“We must both, I’m afraid, recognize that, as we grow older, we become like old cars — more and more repairs and replacements are necessary” (C. S. Lewis).
AS OUR BODIES BECOME DILAPIDATED, WE’RE REMINDED THAT REPAIRS ARE A FACT OF LIFE. We spend what seems like an inordinate amount of time fixing things, and we probably wish we could spend that time in more productive pursuits, but in the real world, repairs are unavoidable. We have to take time for maintenance.
The reason repairs are necessary is that everything tends to degrade. Over time, everything falls into “disrepair.” And this is no less true of intangible things than it is of those that are physical. Left to themselves, things don’t get better — they degrade. It’s true of houses. It’s true of appliances. It’s true of everything in the world.
Note, however, that we don’t have to actually damage something in order for it to become dilapidated. Things degrade all by themselves. If we simply do nothing, we’ll still find that repairs have to be made. In fact, it’s doing nothing that usually increases the need for repairs. When we neglect something and it starts to fall apart, rather than make the small repair promptly, we put it off. And eventually, the fix is much more drastic and costly than it should have been.
It was Samuel Johnson who said, “A man, sir, should keep his friendships in constant repair.” He was right. Whatever physical possessions we have that require maintenance, our relationships are even more important to tend to — and just as our physical “stuff” needs occasional fixing, so do our relationships. None of us has any relationship that doesn’t have to be repaired from time to time. And the closer and more intimate the relationship, the more we should value it enough to fix it when it needs fixing. Repairs are a big part of love.

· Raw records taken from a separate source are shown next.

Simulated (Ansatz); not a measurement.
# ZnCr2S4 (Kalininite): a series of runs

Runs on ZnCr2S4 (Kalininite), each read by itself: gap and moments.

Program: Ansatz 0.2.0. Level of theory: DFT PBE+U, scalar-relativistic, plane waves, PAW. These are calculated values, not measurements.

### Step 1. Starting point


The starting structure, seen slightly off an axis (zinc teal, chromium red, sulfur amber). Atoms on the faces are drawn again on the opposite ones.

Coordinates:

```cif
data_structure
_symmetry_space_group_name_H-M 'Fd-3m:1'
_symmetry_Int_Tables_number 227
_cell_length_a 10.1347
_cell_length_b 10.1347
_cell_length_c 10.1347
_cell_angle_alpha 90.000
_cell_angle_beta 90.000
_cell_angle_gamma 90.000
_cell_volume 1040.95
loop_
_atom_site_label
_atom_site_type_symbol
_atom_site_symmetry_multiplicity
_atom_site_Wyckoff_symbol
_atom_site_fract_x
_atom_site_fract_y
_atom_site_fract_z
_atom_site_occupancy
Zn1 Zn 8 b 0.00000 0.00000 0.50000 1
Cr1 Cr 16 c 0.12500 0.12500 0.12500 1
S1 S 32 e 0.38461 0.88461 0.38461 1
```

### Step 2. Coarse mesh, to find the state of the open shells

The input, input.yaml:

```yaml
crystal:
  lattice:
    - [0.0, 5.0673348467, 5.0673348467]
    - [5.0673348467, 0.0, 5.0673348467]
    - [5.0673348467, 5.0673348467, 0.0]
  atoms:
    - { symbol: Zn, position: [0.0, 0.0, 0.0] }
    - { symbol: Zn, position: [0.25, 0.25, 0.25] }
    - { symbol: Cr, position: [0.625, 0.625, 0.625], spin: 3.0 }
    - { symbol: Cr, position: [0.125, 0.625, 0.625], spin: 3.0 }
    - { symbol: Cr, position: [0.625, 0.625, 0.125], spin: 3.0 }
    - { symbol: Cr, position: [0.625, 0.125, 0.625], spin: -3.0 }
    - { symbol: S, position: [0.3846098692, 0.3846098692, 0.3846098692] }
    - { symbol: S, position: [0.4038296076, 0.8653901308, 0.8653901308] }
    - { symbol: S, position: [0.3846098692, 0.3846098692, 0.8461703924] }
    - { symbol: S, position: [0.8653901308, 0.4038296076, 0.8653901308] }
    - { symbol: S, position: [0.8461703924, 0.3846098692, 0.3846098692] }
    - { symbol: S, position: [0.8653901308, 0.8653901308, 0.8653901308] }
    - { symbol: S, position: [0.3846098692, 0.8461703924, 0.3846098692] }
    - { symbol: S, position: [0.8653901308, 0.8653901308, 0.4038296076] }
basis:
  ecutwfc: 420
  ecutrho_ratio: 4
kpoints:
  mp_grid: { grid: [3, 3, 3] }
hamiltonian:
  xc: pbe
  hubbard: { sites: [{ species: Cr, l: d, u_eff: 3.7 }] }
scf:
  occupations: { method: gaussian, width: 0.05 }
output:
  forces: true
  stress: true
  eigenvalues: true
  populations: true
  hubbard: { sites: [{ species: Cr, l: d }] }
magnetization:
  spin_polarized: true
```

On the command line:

Unfortunately, some damage can never be fully repaired. But when we’ve harmed others — even by neglect — we should want to make whatever repairs we can. If there is any compensation we can make, we should be eager to make it. In the end, our conscience needs to know we left nothing undone to repair the damage we caused.
“Fill up that which our lives have left behind. Undo that which we have done amiss. Repair the places we have wasted, bind the hearts we have wounded. Dry the eyes which we have flooded. Make the evil we have done work for good, so that we ourselves would not know it” (Anonymous “Prayer for the Past”).